The SQL standard includes something called recursion in queries. This is also supported by PostgreSQL, but the documentation is a bit obfuscating.
Recursion is only possible withing a WITH
statement that can then be referenced by a final SELECT
statement. A WITH
statement usually looks something like
WITH t AS ( SELECT * FROM real_table; ) SELECT * FROM t
which is comparable to python’s with
statement. A recursive WITH
statement has the structure
WITH RECURSIVE t AS ( non-recursive query UNION [ALL] recursive query ) SELECT * FROM t
If this were really about recursion I would start by looking for the anchor. For example in the definition of the factorial function f(n) the definition f 0 = 1
is a suitable anchor. A Haskell implementation of f(n) reads
f 0 = 1 f n = n * f (n - 1)
which can be called as f 10
to determine f(10). I am stating this for comparison with our SQL implementation.
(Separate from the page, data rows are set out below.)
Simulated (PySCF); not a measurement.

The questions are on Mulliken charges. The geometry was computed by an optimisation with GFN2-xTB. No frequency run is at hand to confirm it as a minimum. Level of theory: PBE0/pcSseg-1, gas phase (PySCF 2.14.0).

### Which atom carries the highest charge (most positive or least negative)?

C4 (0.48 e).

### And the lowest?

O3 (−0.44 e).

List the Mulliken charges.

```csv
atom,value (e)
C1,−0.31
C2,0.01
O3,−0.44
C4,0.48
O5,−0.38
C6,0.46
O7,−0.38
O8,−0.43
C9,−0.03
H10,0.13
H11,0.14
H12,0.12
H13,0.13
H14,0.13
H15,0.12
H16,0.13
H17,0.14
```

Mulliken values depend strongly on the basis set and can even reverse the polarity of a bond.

But actually, WITH RECURSIVE
is not about recursion and I have no idea how the SQL standards committee came up with that name. Instead, this is a method for iterative result build up, where t will play the role of a mutable object. That means we start with the non-recursive query and place it in the final results set. But we also make it available as t to the recursive query. The result of the recursive query is added to the final result set. But again, it is made available to another round of the recursive query. Note that only the result of the recursive query is fed into the recursive query, not the full final result set. The recursion is terminated if the recursive query returns zero rows.
To calculate f(n) we are using f(0) = 1 as starting point. We will first calculate all the pairs (f(n), n) instead of a specific f(n). Note that while t inside the recursive query only contains the output of the previously performed non-recursive query or recursive query, inside the final SELECT
statement it references the final results set:
WITH RECURSIVE t AS ( SELECT 1 AS f, 0 AS n UNION ALL SELECT f * (n + 1), n + 1 FROM t ) SELECT f FROM t WHERE n=10 LIMIT 1
This query returns f(10). The LIMIT 1
is required since SQL cannot guess how many results with n=10
will appear in t, which would lead to an infinite loop.
Note that both implementations, Haskell and SQL, will crash for negative n in one way or the other.
A real world example for SQL recursion can be found in Carnivora where I am using it for unwinding a tree structure.